The new Callaway Epic irons (standard and Pro) build on a key idea of the company’s successful Epic driver: making the face more flexible by stabilizing the framework that supports it.
But as complex as the Great Big Bertha Epic driver’s support rod structure known as “Jailbreak” might be, the complexity of construction behind the new family of Epic irons and hybrids may be another step function greater entirely for two simple reasons: First, irons are much smaller than drivers so having less face area to work with makes it much more challenging to produce ball speed improvements for more distance. Second, unlike drivers, irons cannot be simply a pure distance play because accuracy and trajectory and green-holding flight are just as vital and often harder to achieve.
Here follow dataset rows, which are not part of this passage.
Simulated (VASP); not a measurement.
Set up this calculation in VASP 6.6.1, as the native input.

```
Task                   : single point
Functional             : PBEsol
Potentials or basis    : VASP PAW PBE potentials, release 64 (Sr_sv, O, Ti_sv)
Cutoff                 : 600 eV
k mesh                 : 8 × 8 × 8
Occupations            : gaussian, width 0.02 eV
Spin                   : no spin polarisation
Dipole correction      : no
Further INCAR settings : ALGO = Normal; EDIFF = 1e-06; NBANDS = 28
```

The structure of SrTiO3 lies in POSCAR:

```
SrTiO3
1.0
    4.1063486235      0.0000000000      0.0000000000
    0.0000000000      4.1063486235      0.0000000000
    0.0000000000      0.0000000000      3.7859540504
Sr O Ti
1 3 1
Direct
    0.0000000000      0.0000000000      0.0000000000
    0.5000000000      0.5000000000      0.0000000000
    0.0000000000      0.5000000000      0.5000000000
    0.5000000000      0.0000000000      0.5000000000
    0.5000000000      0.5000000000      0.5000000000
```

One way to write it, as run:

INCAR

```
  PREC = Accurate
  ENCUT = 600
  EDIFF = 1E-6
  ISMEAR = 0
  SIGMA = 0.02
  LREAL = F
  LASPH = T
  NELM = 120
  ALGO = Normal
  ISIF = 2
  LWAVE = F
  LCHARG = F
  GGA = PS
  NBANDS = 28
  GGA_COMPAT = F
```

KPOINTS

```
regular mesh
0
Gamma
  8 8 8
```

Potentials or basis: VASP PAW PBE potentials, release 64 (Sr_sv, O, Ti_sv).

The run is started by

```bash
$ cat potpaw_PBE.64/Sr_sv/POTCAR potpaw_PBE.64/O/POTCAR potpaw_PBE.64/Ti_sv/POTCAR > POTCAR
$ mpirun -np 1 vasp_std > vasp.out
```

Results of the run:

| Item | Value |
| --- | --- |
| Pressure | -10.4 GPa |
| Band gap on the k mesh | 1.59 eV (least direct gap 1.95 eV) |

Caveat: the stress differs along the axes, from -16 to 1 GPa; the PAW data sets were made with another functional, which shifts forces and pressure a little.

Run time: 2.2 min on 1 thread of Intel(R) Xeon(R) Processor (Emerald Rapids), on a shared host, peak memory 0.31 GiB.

Callaway attacked those two challenges of more aggressive ball speed and more consistent division of labor from iron to iron by focusing on two areas: an improved face design and a cutting edge approach to materials. The result was a project that broke new ground for the company in components and process, and with more than 100 technicians and operators touching each iron from beginning to finished product, it also results in the company’s most advanced price point in nearly two decades: $2,000 for a set of eight with steel shafts.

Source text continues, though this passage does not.